The American Civil Liberties Union of Florida has announced an “embarrassing retreat” by Gov. Rick Scott on one of his signature policies. The group released a memo today in which Scott delayed his order requiring state agencies under his control to randomly drug-test their employees, except in the Department of Corrections, where testing will proceed.

Scott’s memo (.pdf), issued the last week, acknowledges the ACLU’s lawsuit challenging the policy, and says testing will proceed in the Department of Corrections, which will “permit the legal issue to be resolved.”

“We are pleased that this new order has delayed subjecting thousands of state employees to demeaning, invasive, and illegal tests of their bodily fluids. But it does not change our Constitutional challenge. Any government search without suspicion of drug use or not directly related to public safety is a violation of privacy protections and we will vigorously move ahead with our challenge,” ACLU Legal Director Randall Marshall said in a statement.

Scott said in a post-cabinet press conference that he intends to pursue drug testing for all the employees under his supervision, eventually.
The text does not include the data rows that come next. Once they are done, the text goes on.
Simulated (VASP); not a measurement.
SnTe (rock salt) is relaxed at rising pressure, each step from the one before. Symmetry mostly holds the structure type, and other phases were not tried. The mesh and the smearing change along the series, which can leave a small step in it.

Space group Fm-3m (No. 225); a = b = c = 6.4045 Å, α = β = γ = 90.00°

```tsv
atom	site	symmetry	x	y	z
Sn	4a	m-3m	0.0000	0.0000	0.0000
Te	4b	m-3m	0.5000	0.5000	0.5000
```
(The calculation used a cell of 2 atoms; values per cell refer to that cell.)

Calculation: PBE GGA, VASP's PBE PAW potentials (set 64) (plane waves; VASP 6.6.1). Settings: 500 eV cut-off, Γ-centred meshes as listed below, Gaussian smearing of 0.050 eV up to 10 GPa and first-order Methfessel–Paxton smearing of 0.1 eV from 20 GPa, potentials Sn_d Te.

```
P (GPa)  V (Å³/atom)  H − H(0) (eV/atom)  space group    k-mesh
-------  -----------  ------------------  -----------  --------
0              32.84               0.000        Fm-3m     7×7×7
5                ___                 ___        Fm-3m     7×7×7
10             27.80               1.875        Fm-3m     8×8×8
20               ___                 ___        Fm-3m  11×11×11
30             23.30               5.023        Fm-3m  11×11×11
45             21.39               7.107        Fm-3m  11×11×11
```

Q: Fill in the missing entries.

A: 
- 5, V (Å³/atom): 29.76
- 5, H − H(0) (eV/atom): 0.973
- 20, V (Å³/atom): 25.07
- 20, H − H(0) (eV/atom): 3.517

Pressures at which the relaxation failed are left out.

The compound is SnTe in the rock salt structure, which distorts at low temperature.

“He is not backing off in his position to drug test state employees,” added spokesman Lane Wright, who said “the memo speaks for itself” as to why Corrections was chosen as the first agency to start testing its employees.

Scott’s original executive order, issued in March, called for state agencies to craft policies for randomly testing employees within 60 days, and gave them another 60 days to notify employees, meaning testing of corrections employees could be on track to start next month.